It’s hard to believe, but that wild-tempered waterfowl Donald Duck made his first appearance 82 years ago in the 1934 Disney short THE WISE LITTLE HEN, part of the ‘Silly Symphonies’ series. Donald’s next film ORPHAN’S BENEFIT teamed him for the first time with frenemy Mickey Mouse, beginning a comic rivalry that lasts to this day. The immoderate mallard began starring in his own cartoons in 1937, begetting a cast of characters such as girlfriend Daisy Duck, nephews Huey, Dewey, and Louie, and uncles Ludwig Von Drake and Scrooge McDuck.
Donald’s flying-off-the-handle personality and riotous fits of anger caused fits of laughter for generations of moviegoers. He made the perfect foil for straight-mouse Mickey, and carried the brunt of their comedic load. The quacking voice of Clarence “Ducky” Nash went a long way towards putting Donald’s over-the-top antics over the top. Every kid tried to imitate that unique duck-like voice (admit it, you did too!). Nash voiced Donald for fifty years until his death in 1985, when animator Tony Anselmo assumed the mantle.

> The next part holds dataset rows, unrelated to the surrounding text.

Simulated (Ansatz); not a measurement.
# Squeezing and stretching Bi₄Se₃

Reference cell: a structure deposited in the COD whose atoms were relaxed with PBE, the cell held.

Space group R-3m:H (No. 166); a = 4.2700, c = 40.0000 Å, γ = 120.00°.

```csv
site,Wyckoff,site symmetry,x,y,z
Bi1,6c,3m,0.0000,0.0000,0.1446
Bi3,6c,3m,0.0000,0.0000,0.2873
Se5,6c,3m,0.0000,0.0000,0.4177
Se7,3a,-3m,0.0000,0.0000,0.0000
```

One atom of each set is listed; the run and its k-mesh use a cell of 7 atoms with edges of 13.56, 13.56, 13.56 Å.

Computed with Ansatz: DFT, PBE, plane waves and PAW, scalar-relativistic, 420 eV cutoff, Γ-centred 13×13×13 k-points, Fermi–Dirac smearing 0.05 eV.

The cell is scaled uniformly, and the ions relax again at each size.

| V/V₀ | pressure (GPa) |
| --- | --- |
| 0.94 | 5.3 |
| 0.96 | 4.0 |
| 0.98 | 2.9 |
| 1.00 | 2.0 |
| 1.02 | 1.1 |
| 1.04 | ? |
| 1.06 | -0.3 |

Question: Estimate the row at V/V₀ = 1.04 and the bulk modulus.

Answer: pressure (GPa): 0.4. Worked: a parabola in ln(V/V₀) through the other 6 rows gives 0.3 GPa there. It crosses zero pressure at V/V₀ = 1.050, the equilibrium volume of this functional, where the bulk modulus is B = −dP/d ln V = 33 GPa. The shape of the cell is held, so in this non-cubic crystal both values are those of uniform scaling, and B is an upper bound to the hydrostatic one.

The ballistic bird also found fame on television, video games, Big Little Books, and most memorably in a comic book series by legendary illustrator Carl Barks that are worth big money to comic collectors today. Donald even won an Oscar for 1943’s DER FUEHER’S FACE. In fact, he made many a patriotic propaganda film during the World War II era, including THE SPIRIT OF ’43, where the question is posed to pay your taxes or support the Axis:
So happy birthday to my second favorite animated duck (sorry, but Daffy’s #1 in my book!). Long may you rant and rave!